Teekay's FPSO Buy to Keep Sevan Marine Afloat

SEVAN Marine was pleased to announce on Sept. 30 an agreement for financial restructuring and industrial partnership with Teekay Corporation. This agreement involves the sale of FPSO Sevan Voyageur, FPSO Sevan Piranema and FPSO Sevan Hummingbird to Teekay, the raising of new equity in Sevan Marine and a restructuring of the Company’s indebtedness. The details of the Agreement were disclosed in the stock exchange notice dated Oct. 18, which is available on the Company's website.

The final approval and execution of the Teekay Transactions and hence the restructuring itself is, at the date of this report, still subject to uncertainties which would impact the assumptions applied in the preparation of the Q3 2011 financial statements. In a situation where the Company was not to succeed in executing the Teekay Transactions, or any alternative and unlikely alternative restructuring, the Company will most likely be required to file for bankruptcy.

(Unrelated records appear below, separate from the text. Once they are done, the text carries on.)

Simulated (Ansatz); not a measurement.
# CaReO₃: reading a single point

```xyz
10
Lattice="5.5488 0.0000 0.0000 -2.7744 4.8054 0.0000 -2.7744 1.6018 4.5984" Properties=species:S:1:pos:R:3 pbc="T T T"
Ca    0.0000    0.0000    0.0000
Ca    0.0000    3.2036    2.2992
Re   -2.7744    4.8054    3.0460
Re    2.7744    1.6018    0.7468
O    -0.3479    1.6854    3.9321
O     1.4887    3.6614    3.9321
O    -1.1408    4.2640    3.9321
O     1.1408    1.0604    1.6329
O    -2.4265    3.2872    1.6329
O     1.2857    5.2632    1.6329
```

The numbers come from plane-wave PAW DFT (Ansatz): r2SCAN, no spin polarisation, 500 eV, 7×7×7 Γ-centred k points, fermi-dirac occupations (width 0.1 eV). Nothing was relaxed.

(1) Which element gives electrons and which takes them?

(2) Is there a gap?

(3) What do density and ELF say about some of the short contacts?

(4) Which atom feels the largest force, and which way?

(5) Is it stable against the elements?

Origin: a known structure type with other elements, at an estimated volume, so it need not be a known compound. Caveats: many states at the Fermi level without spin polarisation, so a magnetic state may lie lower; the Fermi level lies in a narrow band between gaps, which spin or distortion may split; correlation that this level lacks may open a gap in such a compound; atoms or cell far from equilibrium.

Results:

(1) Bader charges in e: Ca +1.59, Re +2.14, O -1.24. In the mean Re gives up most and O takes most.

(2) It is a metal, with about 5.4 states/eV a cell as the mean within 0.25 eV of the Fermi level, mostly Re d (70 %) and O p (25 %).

The proposed Teekay Transactions result in the disposal of substantial assets and operations of the Company. As of Sept. 30, these operations have been reclassified as discontinued operations in accordance with International Financial Reporting Standards (IFRS) with the current and historical financial statements being restated accordingly.

The Teekay Transactions result in impairment and accounting losses that have adversely impacted the third quarter results by US $284.9 million. The impairments and accounting losses are of a non-cash nature.

The impairments and losses are specified as follows:

  1. FPSOs, $162.1 million 
  2. Other fixed assets, $3.6 million
  3. Operating income/expense, $24.0 million 
  4. Def. Tax Assets, $15.3 million 
  5. Drilling Shares, $79.9 million 

TOTAL: $284.9 million

The impairments on the FPSOs are specified as follows:

  • Piranema $14.9 million
  • Hummingbird $116 million
  • Voyageur $61 million

TOTAL: $162.1 million

Following the impairments and accounting losses, net loss for the quarter amounted to US $295.7 million. In accordance with IFRS, the gains from any debt remission as contemplated in the Agreement can only be accounted for at the time of the formal release of obligations by the bondholders.

Subject to formal approval, the gains from the debt remission will be accounted for within the fourth quarter of 2011 with respect to all but the FPSO Sevan Voyageur Bond. Gains from the FPSO Sevan Voyageur Bond remission will be accounted for upon the sale of the FPSO Sevan Voyageur, which is expected to take place in Q3 2012. Gains from the debt remission and debt to equity conversion arising out of the Teekay Transactions are forecast to be approximately USD $216 million, of which approximately USD $33 million relates to the FPSO Voyageur Bond as of September 30, 2011.

The net equity as of September 30, 2011 is negative by US $173 million due to the adverse accounting effects arising from the proposed Teekay Transactions. The accounting gains on debt remission as well as the contemplated capital increase are expected to restore the Company’s equity position in the fourth quarter of 2011.

At the date of this report, the Company is in breach of several covenants under its financing arrangements. On October 18, 2011, bondholders representing more than 2/3 in each of the Company’s bond loans confirmed agreement to the terms set out in the Agreement by entering into a lock-up and voting agreement with the Company under which they have, inter alia and subject to certain terms and conditions, committed to vote in favour of the proposed Teekay Transactions in their respective bondholders’ meetings and agreed not to exercise any acceleration rights available to them under the bond loans.

In addition, in October 2011, E.ON together with the US $230 million bank facility syndicate led by ING and the US $82.3 million securitization facility led by Investec entered into standstill agreements where under they agreed, subject to certain terms and conditions, not to exercise any acceleration rights or other remedies available to them under the relevant agreements for the period up until November 30, 2011.

The proposed Teekay Transactions including the capital increase of minimum US $25 million from the Teekay Placement and net proceeds from the US $25 million Stakeholder Placement, which is yet to be subscribed for, would provide the Company with sufficient working capital to support its requirements going forward and significantly reduce its debt burden.

The Teekay Transactions will lead to a substantial reduction of the Company’s debt burden. The Company will retain its core intellectual property rights and engineering core competence, which it intends to leverage by seeking additional license agreements and projects that utilise Sevan’s unique cylindrical hull concept. It will also be supported by a strong industrial partner and shareholder in the form of Teekay. The Board believes that the Teekay Transaction represents a positive restructuring outcome for all parties, including creditors, customers, staff and shareholders.